Outside Online Archives

Outside magazine, March 1996

By Patrick Clinton

Why can't we get syrup from trees other than maples? Is oaken pancake syrup possible?
Nick Galbreath, Boston, Massachusetts

You can make syrup out of sap from some other trees, such as the butternut and the box elder, a cousin of the maple. There's even minor commercial production of birch syrup. But for the most part, only the sugar maple has sweet-enough sap to make its harvest worthwhile. You'd have to boil down 150 gallons of birch sap for a gallon of syrup; the ratio is about 40 to one for maple sap.

Sweetness, however, is just part of the story. Most trees don't "bleed" sap like maples do. (Even maples bleed significantly only in late winter when they're preparing to emerge from dormancy.) Oaks have a more evolved circulatory system. They transport fluids only in a narrow ring under the bark, so they heal quickly when cut.

Even if you could collect a bucket of oak squeezins, you might not want them center stage on your flapjacks. According to U.S. Forest Service plant pathologist Phil Wargo, "Ring-porous trees like oaks convert carbohydrates into brown grungy things." The grunge helps fight off fungi, which are big killers of trees. Very useful for the oak, of course, but no perk at the pancake house.
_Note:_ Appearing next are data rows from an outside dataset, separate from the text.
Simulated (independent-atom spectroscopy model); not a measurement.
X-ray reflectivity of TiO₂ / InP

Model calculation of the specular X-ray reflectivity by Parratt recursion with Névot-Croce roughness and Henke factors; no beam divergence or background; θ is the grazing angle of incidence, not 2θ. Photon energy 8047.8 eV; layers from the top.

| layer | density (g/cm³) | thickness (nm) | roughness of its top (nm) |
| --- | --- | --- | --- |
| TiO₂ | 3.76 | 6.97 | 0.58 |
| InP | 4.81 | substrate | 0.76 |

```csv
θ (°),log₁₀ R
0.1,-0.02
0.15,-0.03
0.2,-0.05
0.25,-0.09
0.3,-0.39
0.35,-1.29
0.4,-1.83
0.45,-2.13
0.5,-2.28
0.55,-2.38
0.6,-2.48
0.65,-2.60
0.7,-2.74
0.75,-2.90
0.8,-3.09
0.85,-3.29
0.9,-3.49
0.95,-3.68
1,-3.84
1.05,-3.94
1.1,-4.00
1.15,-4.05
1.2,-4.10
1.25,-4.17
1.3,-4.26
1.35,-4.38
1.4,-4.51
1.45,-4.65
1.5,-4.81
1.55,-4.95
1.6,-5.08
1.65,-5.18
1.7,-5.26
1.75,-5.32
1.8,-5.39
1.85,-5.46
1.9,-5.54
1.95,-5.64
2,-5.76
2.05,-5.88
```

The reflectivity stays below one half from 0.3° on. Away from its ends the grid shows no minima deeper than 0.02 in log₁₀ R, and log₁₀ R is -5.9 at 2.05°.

Earth's core is constantly losing heat, right? Should we be worried about global cooling?
Karen Erlandson, Goleta, California

Actually, earth is far from becoming the third snowball from the sun. The core got hot about 4.5 billion years ago, when Earth collided with another planet-size body. The core temperature was 10,000 or 12,000 degrees Fahrenheit then, and it's dropped by only about a thousand degrees since. At that rate, the core will be toasty for tens of billions of years. Besides, it doesn't contribute much to the total planetary energy picture: Scientists measure the heat energy radiated at Earth's surface in milliwatts per square meter, and a football-field-size parcel gives off about 200 wattsenough to power a couple of light bulbs.

Earth's radioactive elements produce new heat all the time. But the main reason the core has stayed hot, according to University of California Berkeley geophysicist Raymond Jeanloz, is that rock is a terrific insulator. "Even if you could instantly turn off the core heat, we wouldn't know it for millions of years," he says. "We'd have volcanoes and earthquakes for a long time to come." So don't you worry.

How do boomerangs work?
Chris Mills, Seattle, Washington

Before I explain this, Chris, I want you to meditate on one of life's mysteries: If you watch the wheel of a bicycle someone's riding, the spokes above the axle move away from you faster than the spokes below the axle. Got it? Take your time.

The wings of a boomerang are like the spokes of a wheel. You throw a 'rang vertically, like a knife, as opposed to horizontally, like a Frisbee, and the wing on top always has more airspeed than the one on the bottom. The wings are airfoils, which means they create lift; the more airspeed, the more lift. (Remember, the boomerang is soaring sideways, so it "lifts" to the side, not up.) If you're still with me, the top wing has more lift than the bottom wing, so lift forces threaten to tip the boomerang over.

But it doesn't tip, because of gyroscopic precession, the same force that makes tops wobble weirdly when you play with them. Precession relocates forces that act on spinning bodies. In this case, it takes the tipping force and moves it 90 degrees forward, so it becomes a steering force. The boomerang turns and keeps turning until it comes back. Simple and elegant. Kind of makes you wish aborigines had designed Windows 95.